Degree of silanization typically ranges from 8% to 60%, preferably from 12% to 50%. When degree of silanization is too low, it may not provide sufficient steric stabilization for long term ink stability, while high degree of silanization may not have enough silanol groups left on the silica particle surface to prevent corrosion of the printhead.

Typically, the ink may contain silanized silica particles up to approximately 8%, preferably from about 0.1 to about 5%, and more preferably from about 0.1 to about 3%, by weight, based on the total weight of the ink.

Pigments

The colorant used for printing the colored image may be a dye or a pigment. Dyes include disperse dyes, reactive dyes, acid dyes and the like. The term “pigment” as used herein means an insoluble colorant that requires to be dispersed with a dispersant and processed under dispersive conditions in the presence of a dispersant. Pigmented inks are preferred.

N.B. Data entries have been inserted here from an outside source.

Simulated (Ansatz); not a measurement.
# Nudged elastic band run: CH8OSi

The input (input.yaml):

Pigments suitable for being used are those generally well-known in the art for aqueous inkjet inks. The selected pigment(s) may be used in dry or wet form. For example, pigments are usually manufactured in aqueous media, and the resulting pigments are obtained as a water-wet presscake. In presscake form, the pigment does not agglomerate to the extent it would in dry form. Thus, pigments in water-wet presscake form do not require as much mixing energy to de-agglomerate in the premix process as pigments in dry form. Representative commercial dry pigments are listed in U.S. Pat. No. 5,085,698.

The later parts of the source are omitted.